Skip to content

Language and Grounding v1

This guide adds one small language-facing ladder on top of the shared primitive Retriever type families.

The rule stays the same as the rest of the advanced examples: - keep primitive shared payloads in core, - use composite Flow[...] structure for local grouping, - keep model-specific request/response packets and domain bundles out of the first teaching path.

1. Caption to primitive plan text

Start with the smallest language-only example:

pixi run -e golden-local demo-language-caption-plan

This uses the canonical language primitives directly: - Caption - PlanStepText - PlanText

It demonstrates the preferred surface for simple planner outputs: primitive plan text first, larger domain bundles later if they prove stable.
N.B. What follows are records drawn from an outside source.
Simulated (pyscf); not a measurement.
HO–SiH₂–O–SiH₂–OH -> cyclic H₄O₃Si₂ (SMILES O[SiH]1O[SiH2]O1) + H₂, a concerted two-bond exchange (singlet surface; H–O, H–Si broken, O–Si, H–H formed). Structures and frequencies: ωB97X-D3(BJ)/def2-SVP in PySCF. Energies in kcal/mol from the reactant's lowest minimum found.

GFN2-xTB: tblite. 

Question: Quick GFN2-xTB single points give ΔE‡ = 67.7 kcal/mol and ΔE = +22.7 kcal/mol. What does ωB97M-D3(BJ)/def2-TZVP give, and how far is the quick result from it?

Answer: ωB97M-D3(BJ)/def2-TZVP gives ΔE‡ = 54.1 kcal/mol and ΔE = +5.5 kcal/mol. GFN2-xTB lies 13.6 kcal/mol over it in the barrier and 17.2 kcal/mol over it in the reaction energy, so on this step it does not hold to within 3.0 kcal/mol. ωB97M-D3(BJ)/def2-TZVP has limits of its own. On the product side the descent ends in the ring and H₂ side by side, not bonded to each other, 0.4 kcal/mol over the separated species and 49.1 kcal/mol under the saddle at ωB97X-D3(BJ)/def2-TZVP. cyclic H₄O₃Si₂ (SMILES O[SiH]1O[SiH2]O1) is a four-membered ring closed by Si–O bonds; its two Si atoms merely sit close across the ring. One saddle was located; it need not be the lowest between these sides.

2. Ground a referring expression with detections

Then add one structural composition example:

pixi run -e golden-local demo-language-grounded-reference

This combines: - ReferringExpression - DetectionBatch - GroundedPhrase

The interesting part is the structure, not a custom envelope. The example keeps that explicit by using language and perception primitives directly.

3. Relationship to the other ladders

  • perception_examples/ teaches frame, detection, mask, and point-target payloads.
  • memory_examples/ adds persistent local state on top of those primitives.
  • language_examples/ adds primitive language and grounding payloads.
  • core_composition/ then shows how to compose larger reusable pipeline slices.

4. What stays out of the first ladder

These examples intentionally do not teach: - model-specific VLM request/response packets, - prompt orchestration metadata, - large domain plans, - Larger integrated planning bundles.

Those belong in higher-level packages or later examples once the primitive type surface is already clear.